Practice Problem Set 3 Solutions
Suppose that you are given the bitmap representation of a set \(S\) of non-negative integers. Describe how to find the smallest non-negative integer \(x\) that is not a member of \(S\), in a constant number of integer operations.
(This is an important operation in combinatorial game theory, where it is called the “minimum excluded value” or “mex”. It is also needed in graph algorithms for greedy coloring.) You may assume that the dictionary
set2elementfrom the lecture notes has already been computed and that looking up a key-value pair in that dictionary is allowed among the constant number of operations that you perform. You may also assume that the resulting value \(x\) is within the range of values allowed by your bitmap set representation.)Solution:
set2element[(x+1)&~x]; there are many equivalent expressions.Suppose we wish to maintain a set of \(n\) items and a numbering of the items (a function mapping the items to a small range of integers), so that each two items in the set are mapped to distinct numbers, and so that we can look up the number for each item in the set in constant time. If the set changes, the numbering can also change. These numbers could be used, for instance, as indexes into arrays to store information about the items. Describe how to do this using a cuckoo-hash based set representation, without using any more storage space than the set itself would already use.
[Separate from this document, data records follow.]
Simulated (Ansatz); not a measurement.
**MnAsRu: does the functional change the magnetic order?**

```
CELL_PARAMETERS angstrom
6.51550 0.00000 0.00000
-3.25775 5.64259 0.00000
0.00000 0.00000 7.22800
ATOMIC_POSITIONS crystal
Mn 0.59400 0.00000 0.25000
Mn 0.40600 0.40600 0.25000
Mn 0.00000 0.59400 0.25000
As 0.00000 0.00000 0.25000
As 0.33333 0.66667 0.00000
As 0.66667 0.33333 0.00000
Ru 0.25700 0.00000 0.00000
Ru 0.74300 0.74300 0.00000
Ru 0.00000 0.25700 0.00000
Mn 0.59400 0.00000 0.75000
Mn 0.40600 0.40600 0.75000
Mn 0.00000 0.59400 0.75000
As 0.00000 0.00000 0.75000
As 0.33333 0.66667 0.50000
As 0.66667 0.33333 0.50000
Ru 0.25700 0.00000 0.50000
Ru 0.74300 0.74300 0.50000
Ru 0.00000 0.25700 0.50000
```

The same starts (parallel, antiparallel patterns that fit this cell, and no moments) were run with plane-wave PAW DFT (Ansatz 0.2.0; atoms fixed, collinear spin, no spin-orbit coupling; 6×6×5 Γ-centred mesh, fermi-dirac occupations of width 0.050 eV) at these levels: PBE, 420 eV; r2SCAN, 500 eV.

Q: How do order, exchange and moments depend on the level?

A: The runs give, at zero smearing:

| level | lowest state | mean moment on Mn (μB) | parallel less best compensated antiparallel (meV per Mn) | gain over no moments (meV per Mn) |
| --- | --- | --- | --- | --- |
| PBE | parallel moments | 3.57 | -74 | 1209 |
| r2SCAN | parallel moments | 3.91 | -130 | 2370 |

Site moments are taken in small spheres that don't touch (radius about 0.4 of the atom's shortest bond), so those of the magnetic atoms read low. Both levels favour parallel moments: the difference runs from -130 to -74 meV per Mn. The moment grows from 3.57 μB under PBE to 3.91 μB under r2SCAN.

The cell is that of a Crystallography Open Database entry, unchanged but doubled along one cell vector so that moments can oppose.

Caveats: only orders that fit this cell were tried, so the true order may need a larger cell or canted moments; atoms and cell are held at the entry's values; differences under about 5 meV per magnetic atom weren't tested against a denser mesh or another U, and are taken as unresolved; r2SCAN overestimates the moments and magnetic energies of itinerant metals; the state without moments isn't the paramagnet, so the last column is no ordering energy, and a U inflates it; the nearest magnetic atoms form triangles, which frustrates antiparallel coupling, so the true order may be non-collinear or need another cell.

Solution: Store the items in a cuckoo hash table and use the index of the cell containing \(x\) as the number for \(x\).
The lecture notes include a lower bound showing that (under standard assumptions) it is not possible to handle disjoint-set queries in substantially sublinear time per query, using a data structure whose construction takes polynomial time and space. However, this does not rule out fast queries using bigger and slower-to-construct data structures.
Suppose that:
We are given as input a family of \(n\) sets \(S_i\), each of size \(k\).
Each set is a subset of the numbers from \(0\) to \(N-1\) for some \(N\) (either because they were given that way or because we used the answer to question 2 to number the set elements)
We wish to handle disjoint-set queries of the following form: given a query set \(Q\) of size \(k\), as a list of its elements, answer “yes” if the input sets include a set \(S_i\) that is disjoint from \(Q\), or “no” if no such set exists. When the answer is yes, it is not necessary to find which set \(S_i\) is disjoint.
Describe how to use bitmaps to represent a set-of-sets data structure that can answer disjoint-set queries in time \(O(k)\), using a data structure whose space and construction time is exponential in \(N\). You may assume that operations on \(N\)-bit binary numbers, and that array indexing using numbers of this size, take constant time per operation.
Solution: Represent subsets of the numbers from \(0\) to \(N-1\) as \(N\)-bit integers, and build a bitmap of the \(N\)-bit integers that represent queries that are disjoint from the input sets. It takes \(O(k)\) time to convert a query to the integer that represents it, after which we can simply look up this integer in the bitmap.
We have seen that, to achieve a false positive rate of \(\varepsilon\) for a set of \(n\) items, Bloom filters need \((n\log_2 1/\varepsilon)/\log 2\) bits of storage. We didn't analyze quotient filters and cuckoo filters as precisely, but for the purposes of this problem let's assume that they use \(n(2+\log_2 1/\varepsilon)\) bits. Assuming that this bound is accurate, for which values of \(\varepsilon\) do cuckoo filters use fewer bits than Bloom filters, and for which values of \(\varepsilon\) do quotient and cuckoo filters use more bits? (It is acceptable to solve this numerically by writing a short computer program. Logarithms without subscripts are natural logarithms.)
Solution: Let \(x=\log_2 1/\varepsilon\). We need to solve the equation \[\frac{x}{\log 2}=x+2.\] Subtracting \(x\) from both sides and multiplying by \((\log 2)/(1-\log 2)\) gives \[x=\frac{2\log 2}{1-\log 2}\approx 4.518\] and \[\varepsilon=\frac{1}{2^x}\approx 0.0437.\] For smaller values of \(\varepsilon\) than this, quotient and cuckoo filters use fewer bits than Bloom filters; for larger values of \(\varepsilon\) than this, they use more bits than Bloom filters.